CBT’s View: Council at crossroads in dilemma over Crosscreek

The Columbia City Council will decide on March 3 whether to approve the commercial development plan proposed for U.S. 63 and Stadium Boulevard.

The owners of Stadium 63 Properties want to build infrastructure and structures for more than a dozen businesses on lots that cover about 70 acres, an area roughly the same size as the Columbia Mall.

The businesses would include a First National Bank branch, an MFA Break Time convenience store, a Taco Bell and a Machens Toyota dealership, while other buildings are designed for retail stores and restaurants.

The development is planned for an environmentally sensitive area, where the north and south forks of Grindstone Creek adjoin. It’s also considered by many to be a gateway into the city and a tone-setter for future development along Stadium, which will extend to Interstate 70 in the coming years.

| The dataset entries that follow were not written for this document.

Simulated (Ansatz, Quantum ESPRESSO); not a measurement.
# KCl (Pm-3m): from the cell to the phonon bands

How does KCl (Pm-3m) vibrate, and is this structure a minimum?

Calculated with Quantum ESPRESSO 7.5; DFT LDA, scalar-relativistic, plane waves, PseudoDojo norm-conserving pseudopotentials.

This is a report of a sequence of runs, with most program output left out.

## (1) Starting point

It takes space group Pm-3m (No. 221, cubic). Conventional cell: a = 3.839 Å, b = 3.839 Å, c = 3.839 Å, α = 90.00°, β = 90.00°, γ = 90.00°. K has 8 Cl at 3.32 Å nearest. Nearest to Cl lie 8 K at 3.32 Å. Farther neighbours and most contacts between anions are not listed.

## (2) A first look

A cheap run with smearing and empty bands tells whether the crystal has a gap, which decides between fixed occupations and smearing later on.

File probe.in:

Jerry Wade says the development is one of the most important issues he’s faced in his 16 years on the Planning and Zoning Commission and the City Council, and the scope is indeed the largest since the mall development in the early 1980s.

The main point of contention is the car dealership. The developer wants to change a plan previously approved by the council, with the blessing of the nearby neighborhoods, which allowed for the construction of a hotel and listed a car dealership as one of the excluded uses.

But the issue has expanded into a kind of referendum on development. It’s a line in the sand to many of those who believe Columbia’s development has been haphazard in past years. And it’s a litmus test to those who tend to support developments of all kind and believe a “no” vote would signal that the council has indeed become anti-development and should be expanded to include at-large wards.

The P&Z Commission voted 5-3 against the development plan after neighbors criticized the plan’s lack of landscaping and proper architectural aesthetics, its tall lights and the expected noise from the dealership’s intercom system. Commission members also expressed concerns that stormwater runoff would pollute the creek and that agreements with neighborhoods should not be broken without their blessing.

The council was on the verge of voting against the plan at the Feb. 4 meeting when Mayor Darwin Hindman persuaded his colleagues to put off the decision for a month.

Hindman and others have referred to the expanse of bare dirt at the intersection as the “moonscape,” and during the meeting he said “a spectacular amount of grading took place on the basis of speculation in order to make it as developable as possible.”

The council could follow the lead of newcomers who believe in “smart growth” and that previous decisions led to unsightly suburban sprawl, and vote “no” to send a loud symbolic message to the development community while punishing Stadium 63 Properties for clear-cutting the land.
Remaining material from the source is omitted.